Another question about ratios of Pochhammer symbols

Question

My question is similar to this question. Can $$\frac{(11/6)_n (7/6)_n (3/2)_n}{(3)_n}$$ be expressed 'nicely' in terms of factorials just like $(1/6)_n (1/2)_n (5/6)_n$ in the aforementioned question? Is there a general formula which allows one to convert from Pochhammer symbols to factorials?

Answer 1

Using the key formula for rising factorials of rational numbers

$$\left(\frac{a}b\right)_n=\frac1{b^n}\prod_{k=1}^n(bk+a-b),$$

one sees that the numerator of the ratio $R_n$ to be computed is $$\left(\frac{11}6\right)_n\left(\frac{9}6\right)_n\left(\frac{7}6\right)_n=\frac1{6^{3n}}\prod_{k=1}^n(6k+5)(6k+3)(6k+1)=\frac1{6^{3n}}\,(\ast).$$ The product $(\ast)$ on the RHS enumerates every odd integer from $7$ to $6n+5$ hence, inserting every even number from $8$ to $6n+6$ included, one sees that $$(\ast)=\frac{(6n+6)!}{6!}\prod_{k=4}^{3n+3}\frac1{2k}=\frac{(6n+6)!}{6!}\frac{3!}{2^{3n}(3n+3)!}.$$ On the other hand, $$(3)_n=\frac{(n+2)!}2,$$ hence the whole ratio to be computed is $$ R_n=\frac1{6^{3n}}\frac{(6n+6)!}{6!}\frac{3!}{2^{3n}(3n+3)!}\frac2{(n+2)!}=\frac1{12^{3n}}\frac{(6n+6)!}{(3n+3)!(n+2)!}\frac{3!2!}{6!}.$$ Using the identity $$ \frac{(a+b)!}{b!}=(b+1)_a, $$ for various integers $(a,b)$, one gets finally the pair of equivalent formulas

$$R_n=\frac1{60}\frac1{12^{3n}}\frac{(6n+6)!}{(3n+3)!(n+2)!}=\frac1{12^{3n}}\frac{(7)_{6n}}{(4)_{3n}(3)_n}.$$

Answer 2

Note that: $$ \left(\frac{11}{6}\right)_n = \left(\frac{11}{6}\right)\left(\frac{5}{6}\right)_{n-1} \\ \left(\frac{7}{6}\right)_n = \left(\frac{7}{6}\right)\left(\frac{1}{6}\right)_{n-1} \\ \left(\frac{3}{2}\right)_n = \left(\frac{3}{2}\right)\left(\frac{1}{2}\right)_{n-1} $$

With this, it should be straightforward.

Answer 3

First of all it is the first answer to give what the OP asked for.

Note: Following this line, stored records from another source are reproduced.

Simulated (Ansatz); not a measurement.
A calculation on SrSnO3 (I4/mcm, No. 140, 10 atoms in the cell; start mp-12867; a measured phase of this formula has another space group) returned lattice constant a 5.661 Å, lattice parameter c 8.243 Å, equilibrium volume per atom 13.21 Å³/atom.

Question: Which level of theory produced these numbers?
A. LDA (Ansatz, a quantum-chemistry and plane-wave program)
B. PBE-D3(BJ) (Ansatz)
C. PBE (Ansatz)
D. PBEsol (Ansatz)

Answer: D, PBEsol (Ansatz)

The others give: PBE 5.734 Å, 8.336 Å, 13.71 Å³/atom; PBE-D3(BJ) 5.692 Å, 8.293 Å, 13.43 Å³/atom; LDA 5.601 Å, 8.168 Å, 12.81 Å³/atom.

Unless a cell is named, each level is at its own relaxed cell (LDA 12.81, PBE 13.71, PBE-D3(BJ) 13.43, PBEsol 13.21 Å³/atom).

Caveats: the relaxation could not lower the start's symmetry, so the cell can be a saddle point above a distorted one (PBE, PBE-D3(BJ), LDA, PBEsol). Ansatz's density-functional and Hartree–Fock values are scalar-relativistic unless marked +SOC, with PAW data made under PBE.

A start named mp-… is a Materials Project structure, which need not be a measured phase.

What I gave you is correct. It is a convention issue. However see what I added. The main thing in your question is to express the Pochhammer symbol in terms of factorials and it was given in this answer. The rest is a convention issue and you can move from one to another as you can see in the add.

Here is what you need

$$ (x)_n=\frac{\Gamma(x+1)}{\Gamma(x-n+1)}, $$

where $\Gamma(x+1)=x!$ is the generalization of the factorial. For instance

$$ (11/6)_n = \frac{\Gamma(17/6)}{\Gamma(17/6-n)}. $$

See (I), (II).

Added: You can use the relation between the falling and rising factorials

$$ x^{(n)} = {(-1)}^n {(-x)}_{{n}} $$

where $ x^{(n)} $ is the rising factorial

$$ x^{(n)} = \frac{\Gamma(x+n)}{\Gamma(x)}. $$